Symposium by Nina Möntmann, RIA.
September 15, 2017, 10am
Box 163 15
SE-103 26 Stockholm
Sweden
Participants: Ivana Bago, Daniel Birnbaum, Dora García with Victoria Durnak and Nora Joung, Annette Jael Lehmann, Ana Texeira Pinto, Sven-Olov Wallenstein
Concept: Nina Möntmann
How can an exhibition, the traditional arena for curated things, be a medium to reflect the implications of information and virtuality in art and society? With art’s own interest in processing and communicating information and transferring data, the physical and visual appearance of classical exhibition formats has been challenged. The concept of “dematerialization” was introduced to the arts in the late 1960s in connection with conceptual art practices. Mainly in the US, in Argentina, Brazil and Eastern Europe, the reduction of the materiality of art works was connected to a political agenda. According to the critic and curator, Lucy Lippard, conceptual artists placed “the idea above the material” as a way “to reflect on or stimulate a Utopian extreme” in times of protesting the Vietnam war and struggling for minority rights. The Argentine writer Oscar Masotta, however, relates the dematerialization of the art object to the potential for mass communication as a tool to mobilize a large group of people, in the times of military dictatorship.
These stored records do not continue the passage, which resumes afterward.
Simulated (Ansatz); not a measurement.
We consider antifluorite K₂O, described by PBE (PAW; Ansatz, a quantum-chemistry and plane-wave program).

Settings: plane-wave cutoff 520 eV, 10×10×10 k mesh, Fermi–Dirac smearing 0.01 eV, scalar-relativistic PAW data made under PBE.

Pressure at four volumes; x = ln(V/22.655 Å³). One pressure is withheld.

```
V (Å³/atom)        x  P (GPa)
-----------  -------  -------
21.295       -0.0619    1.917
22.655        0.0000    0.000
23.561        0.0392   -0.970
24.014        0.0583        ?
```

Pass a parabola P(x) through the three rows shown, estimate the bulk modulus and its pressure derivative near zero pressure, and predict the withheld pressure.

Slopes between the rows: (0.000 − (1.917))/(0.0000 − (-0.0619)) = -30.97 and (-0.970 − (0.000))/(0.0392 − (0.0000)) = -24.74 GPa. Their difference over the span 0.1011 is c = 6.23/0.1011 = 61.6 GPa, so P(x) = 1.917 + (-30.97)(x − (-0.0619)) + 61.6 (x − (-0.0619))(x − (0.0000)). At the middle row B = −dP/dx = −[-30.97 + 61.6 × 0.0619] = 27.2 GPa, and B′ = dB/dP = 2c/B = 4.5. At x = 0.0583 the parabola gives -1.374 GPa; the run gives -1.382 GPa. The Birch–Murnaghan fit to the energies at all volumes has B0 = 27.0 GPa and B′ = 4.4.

By exploring the relations among new information technologies, objects and the human being, the conceptual exhibition Les Immatériaux at the Centre Pompidou in Paris 1985, curated by Jean-Francois Lyotard and Thierry Chaput, could be regarded as a link between a conceptually and a digitally evoked process of dematerialization.
Today digital technologies produce an omnipresent reality, which takes place to a large extent in virtuality. Artists are not only using digital media as a matter of course, but also thematize the proliferating virtual existences of the economy and social relations in their works. In addition, a turning toward dance and theatre can be observed, which likewise require new curatorial approaches as well as institutional structures and exhibition formats that go beyond the traditional role for performative arts to framing exhibitions with occasional events.
In this context, the conventional format of exhibitions as a relational composition of objects is at stake and several fundamental questions arise: What function does the art institution and its collection take on in a world of big data? And in relation to the turmoils of global conflicts, can we imagine a dematerialized art institution as a political arena, offering a safe space to rethink a “Utopian extreme”? And finally: do artists still need the exhibition as a format or medium? The symposium aims at opening this discussion on the changing roles of exhibitions, institutions and curating in the context of dematerialization.